June 9th is Rosé Day, also known as Rosé Wine Day.

A common misconception is that rosé is made by mixing red wine with white wine, but in fact, this process is frowned upon by the wine community. Winemakers create a rosé wine by juicing red grapes and then allowing the juice to soak with the skins for a very short period, usually only two to three days. As soon as the juice begins to take on the beautiful pink color the winemaker desires, the skins are removed and the juice is allowed to ferment, creating delicious rosé.

Rosé Day

If you’re a fan of wine, you’re sure to know that a Red Wine is one that takes a great deal of its color from the grapes, whereas a white wine contains only elements from the juice of the grape itself. But what is this mysterious rosé wine we often hear about? Rosé Wine Day is your chance to learn the difference and just how fantastic the result is. Want it? Rosé wine is the wine that contains only some of the color of the grape skins but lacks the rich and robust color of red wine.

Most people would probably agree that the best way to learn about Rosé Wine Day is to crack open a bottle! But before the wine gets into your system, let us tell you a little bit more about this delicious drink. Rosé Wine Day is the perfect excuse for fans of Rosé to not only enjoy a glass of their favorite wine but to unite with others who enjoy the drink as well. You can make recommendations regarding your favorite types of Rosé, as well as sharing Rosé cocktail recipes and such like. It’s a day of sheer enjoyment and celebration. What’s not to like?
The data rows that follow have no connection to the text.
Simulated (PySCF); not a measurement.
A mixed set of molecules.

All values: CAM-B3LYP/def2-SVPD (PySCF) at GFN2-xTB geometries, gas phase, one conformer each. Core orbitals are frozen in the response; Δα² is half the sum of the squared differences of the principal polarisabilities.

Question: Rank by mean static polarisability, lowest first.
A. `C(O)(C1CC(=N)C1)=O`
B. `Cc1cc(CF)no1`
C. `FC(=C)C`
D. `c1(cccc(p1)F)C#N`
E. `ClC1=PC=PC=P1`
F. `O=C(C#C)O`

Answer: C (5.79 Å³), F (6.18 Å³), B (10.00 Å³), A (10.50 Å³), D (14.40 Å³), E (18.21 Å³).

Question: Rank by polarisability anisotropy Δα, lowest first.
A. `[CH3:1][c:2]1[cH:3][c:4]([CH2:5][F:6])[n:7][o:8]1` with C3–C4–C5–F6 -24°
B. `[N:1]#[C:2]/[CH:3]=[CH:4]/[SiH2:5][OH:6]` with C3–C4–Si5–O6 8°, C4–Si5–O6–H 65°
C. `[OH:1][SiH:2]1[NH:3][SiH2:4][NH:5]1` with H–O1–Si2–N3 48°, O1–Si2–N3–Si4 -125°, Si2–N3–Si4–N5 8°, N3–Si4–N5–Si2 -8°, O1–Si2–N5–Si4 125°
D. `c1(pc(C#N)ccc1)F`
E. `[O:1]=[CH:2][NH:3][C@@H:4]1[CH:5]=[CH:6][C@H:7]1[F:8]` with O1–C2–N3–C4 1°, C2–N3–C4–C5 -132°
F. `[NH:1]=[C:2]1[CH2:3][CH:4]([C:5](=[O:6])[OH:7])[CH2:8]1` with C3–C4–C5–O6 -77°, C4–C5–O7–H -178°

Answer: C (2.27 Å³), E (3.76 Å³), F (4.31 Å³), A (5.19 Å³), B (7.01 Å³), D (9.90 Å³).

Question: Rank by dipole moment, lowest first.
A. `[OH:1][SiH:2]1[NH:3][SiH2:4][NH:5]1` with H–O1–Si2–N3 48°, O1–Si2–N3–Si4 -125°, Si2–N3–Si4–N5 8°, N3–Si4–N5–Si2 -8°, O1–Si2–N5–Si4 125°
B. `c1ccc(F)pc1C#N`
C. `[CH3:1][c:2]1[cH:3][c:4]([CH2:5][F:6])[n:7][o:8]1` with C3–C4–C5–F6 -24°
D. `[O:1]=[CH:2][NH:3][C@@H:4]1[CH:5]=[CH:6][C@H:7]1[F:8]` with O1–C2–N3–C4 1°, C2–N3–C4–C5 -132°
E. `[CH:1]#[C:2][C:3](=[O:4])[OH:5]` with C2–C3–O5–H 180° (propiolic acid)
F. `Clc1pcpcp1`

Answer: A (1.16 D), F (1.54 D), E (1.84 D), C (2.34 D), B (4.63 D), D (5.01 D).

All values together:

There are many different techniques that are used to make delicious Rosé wine. One of the most popular approaches involves red grape varieties being pressed early; typically only around 12-24 hours after maceration. During the process of maceration, phenolics, such as tannins and anthocyanins, which contribute a lot of flavor and color components that are leached from the stems, seeds, and skins that are left in contact with the must.

Most red wines will have a maceration that lasts at least several days. In some cases, this process can last as long as several weeks. With Rosé, the maceration period is very limited, and that is the key difference. This is why the color is less stable, and it is also why a lot of the Rosés on the market have been designed so that they are consumed soon after release. Of course, this is just one technique when it comes to making Rosé, yet it is undoubtedly the most popular one.

Bodvár – House of Rosés is believed to have started Rosé Wine Day. The purpose of this was to raise awareness of this type of wine and to give those who enjoy it a day to celebrate together. To understand a little bit more about the history of Rosé Wine Day, it helps to understand the history of the wine itself.

Wine, as you may know, has been a part of human history for a respectably long time, and throughout its history, it has come to include many different vintages and techniques related to its creation. Among those wines, we have the iconic Champagne, Red Wines, White Wines, Port Wines, Mead (Which is technically a Honey Wine), and of course Rosé wine. Interestingly it’s likely that the further you go back in the history of Red Wines, the more like the new Rosé Wine they were, due to the difference in wine press technology of the time.

This is because a lot of the winemaking techniques that are used to make the more tannic and darker red wines that we see today were not practiced in ancient winemaking. Instead, white and red wine grapes were pressed quickly after the harvest – with very little time for maceration. This was done by feet, hand, or even sackcloth. The result was a juice that was only very slightly pigmented.

One of the most beautiful phrases one may hear used in reference to Rosé Wines is the term “Vin D’une Nuit,” a French term which means “Wine of One Night.” This term references the practice of leaving the wine base in contact with the skin for only a single night, producing the light blush commonly seen in these wines.

In the years following World War II, however, Rosé Wine would begin to explode into the world’s consciousness as a Portuguese Wine Producer started releasing wines of this make that became much desired and something of a world standard. Want to know more? Research these wines as part of your Rosé Wine Day celebration!